Car reviews - Mercedes-AMG - A45 - S
Supercar performance, F1-style fast DCT, improved ride, decisive handling, meaty steering, phenomenal grip, drive modes, track performance monitor, dash quality
Room for improvement
Some rack rattle through bumpy corners, road noise, occasional bumps still get through inside, flaky ‘Hey Mercedes’ voice command
A $100K hyper hatch that can harass a Porsche? Enter the Mercedes-AMG A45 S 4Matic+
23 Apr 2020
That was more than 20 years ago, because the ultimate version of the fourth-gen Benz baby has gone all superfly, with its cool threads, lairy looks and – most importantly – Defcon One 2.0-litre turbo wallop.

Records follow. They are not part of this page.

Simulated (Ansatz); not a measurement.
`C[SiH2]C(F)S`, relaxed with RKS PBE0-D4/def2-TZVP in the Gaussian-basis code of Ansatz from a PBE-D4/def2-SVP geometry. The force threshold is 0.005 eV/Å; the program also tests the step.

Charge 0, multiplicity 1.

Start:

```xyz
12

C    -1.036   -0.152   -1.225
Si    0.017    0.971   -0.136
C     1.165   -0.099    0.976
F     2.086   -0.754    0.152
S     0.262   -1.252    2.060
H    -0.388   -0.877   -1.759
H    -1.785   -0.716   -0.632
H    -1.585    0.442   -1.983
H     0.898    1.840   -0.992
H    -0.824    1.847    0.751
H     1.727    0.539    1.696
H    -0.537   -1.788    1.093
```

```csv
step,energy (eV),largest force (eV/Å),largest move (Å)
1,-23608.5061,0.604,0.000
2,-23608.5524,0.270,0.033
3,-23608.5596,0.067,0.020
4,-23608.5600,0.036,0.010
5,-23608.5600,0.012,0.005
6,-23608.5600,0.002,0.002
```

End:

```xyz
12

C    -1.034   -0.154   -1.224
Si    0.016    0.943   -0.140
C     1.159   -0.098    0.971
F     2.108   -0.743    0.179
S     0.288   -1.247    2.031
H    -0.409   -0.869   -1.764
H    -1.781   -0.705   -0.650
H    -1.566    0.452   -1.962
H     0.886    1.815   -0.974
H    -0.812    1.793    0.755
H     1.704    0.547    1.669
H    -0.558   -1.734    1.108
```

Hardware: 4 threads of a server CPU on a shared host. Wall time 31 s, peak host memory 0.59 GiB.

That’s the long and short of the Mercedes-AMG A45 S, the most super-hot hatch Australia has ever seen. Now available to own for an eye-searing $100K, is it actually that good? (Hint: yes!)
First drive impressions
Nowadays, there are tepid, warm and hot hatches, encompassing everything from an Abarth 500 to a Volkswagen Golf R. And then there is the latest Mercedes-AMG A45 S 4Matic+.
Superficially, you’d be forgiven thinking it’s just a tarted-up latest-gen A-Class, which has exorcised most of the previous version’s issues of patchy interior quality and poor rear-seat and cargo area packaging, but hasn’t blown us away as a definitively better proposition than the ageing Golf 7.5 or Audi A3.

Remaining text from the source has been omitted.